Original report about the failure to support Marines in Afghanistan;

Editor’s note: McClatchy Newspapers foreign correspondent Jonathan S. Landay was embedded with U.S. Marine trainers as they, along with local troops, walked into a trap in eastern Afghanistan on Tuesday.

McClatchy Newspapers

GANJGAL, Afghanistan — We walked into a trap, a killing zone of relentless gunfire and rocket barrages from Afghan insurgents hidden in the mountainsides and in a fortresslike village where women and children were replenishing their ammunition.

“We will do to you what we did to the Russians,” the insurgent’s leader boasted over the radio, referring to the failure of Soviet troops to capture Ganjgal during the 1979-89 Soviet occupation.

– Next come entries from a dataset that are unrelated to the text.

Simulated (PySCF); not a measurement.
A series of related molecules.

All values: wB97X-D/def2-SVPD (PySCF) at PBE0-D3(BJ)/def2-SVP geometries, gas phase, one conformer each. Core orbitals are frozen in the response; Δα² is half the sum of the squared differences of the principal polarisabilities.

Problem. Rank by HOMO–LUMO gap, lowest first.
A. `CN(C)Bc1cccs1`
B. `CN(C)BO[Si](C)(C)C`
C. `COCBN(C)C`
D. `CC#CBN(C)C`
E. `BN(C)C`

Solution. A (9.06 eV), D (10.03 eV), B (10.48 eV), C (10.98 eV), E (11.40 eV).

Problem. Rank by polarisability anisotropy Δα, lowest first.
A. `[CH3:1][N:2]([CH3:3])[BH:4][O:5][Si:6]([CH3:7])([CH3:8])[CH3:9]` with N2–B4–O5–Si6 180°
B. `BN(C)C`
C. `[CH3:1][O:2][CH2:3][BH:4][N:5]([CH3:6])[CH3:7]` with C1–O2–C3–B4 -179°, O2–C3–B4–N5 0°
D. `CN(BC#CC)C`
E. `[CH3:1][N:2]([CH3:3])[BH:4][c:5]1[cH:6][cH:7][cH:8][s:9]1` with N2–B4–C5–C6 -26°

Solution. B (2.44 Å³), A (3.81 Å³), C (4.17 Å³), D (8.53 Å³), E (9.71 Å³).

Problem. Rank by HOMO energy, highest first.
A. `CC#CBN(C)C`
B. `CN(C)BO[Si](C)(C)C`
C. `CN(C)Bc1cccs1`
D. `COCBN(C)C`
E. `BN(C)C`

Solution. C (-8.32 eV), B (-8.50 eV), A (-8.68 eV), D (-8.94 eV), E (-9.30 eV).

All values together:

Dashing from boulder to boulder, diving into trenches and ducking behind stone walls as the insurgents maneuvered to outflank us, we waited more than an hour for U.S. helicopters to arrive, despite earlier assurances that air cover would be five minutes away.

U.S. commanders, citing new rules to avoid civilian casualties, rejected repeated calls to unleash artillery rounds at attackers dug into the slopes and tree lines — despite being told repeatedly that they weren’t near the village.

“We are pinned down. We are running low on ammo. We have no air. We’ve lost today,” Marine Maj. Kevin Williams, 37, said through his translator to his Afghan counterpart, responding to the latter’s repeated demands for helicopters.

Four U.S. Marines were killed Tuesday, the most U.S. service members assigned as trainers to the Afghan National Army to be lost in a single incident since the 2001 U.S.-led invasion. Eight Afghan troops and police and the Marine commander’s Afghan interpreter also died in the ambush and the subsequent battle that raged from dawn until 2 p.m. around this remote hamlet in eastern Kunar province, close to the Pakistan border.